Researchers at the Harvard-Smithsonian Center for Astrophysics have suggested a possible method to do just that. In a recently published study, they have concluded that the JWST will be able to spot the fingerprints of specific atmospheric pollutants which, if found in meaningful concentrations, would reliably indicate the presence of a technologically advanced civilization.
Though seemingly far-fetched, the authors argue that this approach has merit. We expect the atmosphere of life-bearing planets to contain oxygen and methane in abundance, but their detection would not be a conclusive sign of intelligent life. By contrast, some chemicals causing atmospheric pollution are purely artificial and so, according to the scientists, they should be interpreted as a reliable sign that technologically advanced little (not-so-) green men are close-by.
Harvard student Henry Lin and professor Avi Loeb estimate that the JWST should be able to detect tetrafluoromethane (CF4 and trichlorofluoromethane (Ccl3F), two types of chlorofluorocarbons (CFCs), if they are present in concentrations approximately ten times higher than on Earth. These two chemicals are found in aerosols and chemical solvents and have been known to cause the thinning of the ozone layer in our own atmosphere.

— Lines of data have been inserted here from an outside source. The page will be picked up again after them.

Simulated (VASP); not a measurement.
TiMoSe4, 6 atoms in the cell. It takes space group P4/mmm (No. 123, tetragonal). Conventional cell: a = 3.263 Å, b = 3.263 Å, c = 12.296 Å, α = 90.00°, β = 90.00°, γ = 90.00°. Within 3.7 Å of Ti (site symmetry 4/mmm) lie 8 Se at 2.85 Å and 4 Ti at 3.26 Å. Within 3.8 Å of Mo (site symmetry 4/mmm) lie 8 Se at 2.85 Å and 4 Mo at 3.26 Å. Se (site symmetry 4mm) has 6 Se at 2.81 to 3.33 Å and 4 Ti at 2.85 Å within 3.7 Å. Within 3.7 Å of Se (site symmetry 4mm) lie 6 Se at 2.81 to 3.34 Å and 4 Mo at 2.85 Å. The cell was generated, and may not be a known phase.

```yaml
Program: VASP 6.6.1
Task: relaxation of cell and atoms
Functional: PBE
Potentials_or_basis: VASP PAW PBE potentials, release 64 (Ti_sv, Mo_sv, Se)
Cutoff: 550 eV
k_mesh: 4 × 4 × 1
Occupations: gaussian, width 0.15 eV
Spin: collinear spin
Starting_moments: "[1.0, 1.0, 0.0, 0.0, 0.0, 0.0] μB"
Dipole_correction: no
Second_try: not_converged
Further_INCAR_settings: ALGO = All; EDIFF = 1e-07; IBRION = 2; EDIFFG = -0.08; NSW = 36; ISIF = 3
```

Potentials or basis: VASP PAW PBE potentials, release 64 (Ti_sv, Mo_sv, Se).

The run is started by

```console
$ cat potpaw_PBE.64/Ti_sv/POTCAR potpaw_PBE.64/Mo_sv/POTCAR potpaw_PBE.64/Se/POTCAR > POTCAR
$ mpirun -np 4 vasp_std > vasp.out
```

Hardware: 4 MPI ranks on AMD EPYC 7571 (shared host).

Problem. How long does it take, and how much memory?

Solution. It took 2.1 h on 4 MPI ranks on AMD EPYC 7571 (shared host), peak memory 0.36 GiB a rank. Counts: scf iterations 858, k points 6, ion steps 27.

"It is ironic that high concentrations of molecules with high global warming potential (GWP), the worst-case scenario for Earth's climate, is the optimal scenario for detecting an alien civilization, as GWP increases with stronger infrared absorption and longer atmospheric lifetime," say the authors.
But the researchers note that the molecules could also be there not as harming and unwanted pollution, but also, and perhaps more likely, as a way to terraform a planet on the edge of the habitable zone.
"Targeting pollutants like CFCs is ideal, as they are only produced in significant quantities by anthropogenic activities," say the authors. Moreover, the gases could remain in the atmosphere for tens of thousands of years, which increases our chances to spot such a planet even if the civilization had annihilated itself.
Unfortunately, the JWST will only be powerful enough to detect such pollutants on Earth-like planets orbiting white dwarf stars, which are incredibly dense stellar remnants of Sun-like mass and Earth-like size. However, these systems would be an interesting place to look for life, since we have already found a number of promising exoplanets in similar environments.
With JWST, a few hours of integration time will be enough to detect Earth-like levels of water vapor, molecular oxygen, carbon dioxide and other generic biosignatures on planets orbiting a white dwarf; beyond that, observing the same planet for up to 1.7 days will be enough to detect the two CFCs in concentrations of 750 parts per trillion, or 10 times greater than on Earth.
Though admittedly a long shot, this method is more easily achievable than other approaches that have been advanced in recent years, such as looking for city lights, which would demand optics well outside our current capabilities (you'd need a mirror 100 times larger than Hubble's just to detect lights on the planetary system closest to our own). It also doesn't rely on the alien civilization having already found us, as is the case with the more "conventional" method of scouring the electromagnetic spectrum for alien transmissions.
The new method should already become viable for white dwarf systems in five years' time as the JWST goes online. After that, we will most likely be able to expand our search to Earth-like planets orbiting Sun-like stars with the very next generation of space telescopes.
A paper describing the advance appears in The Astrophysical Journal.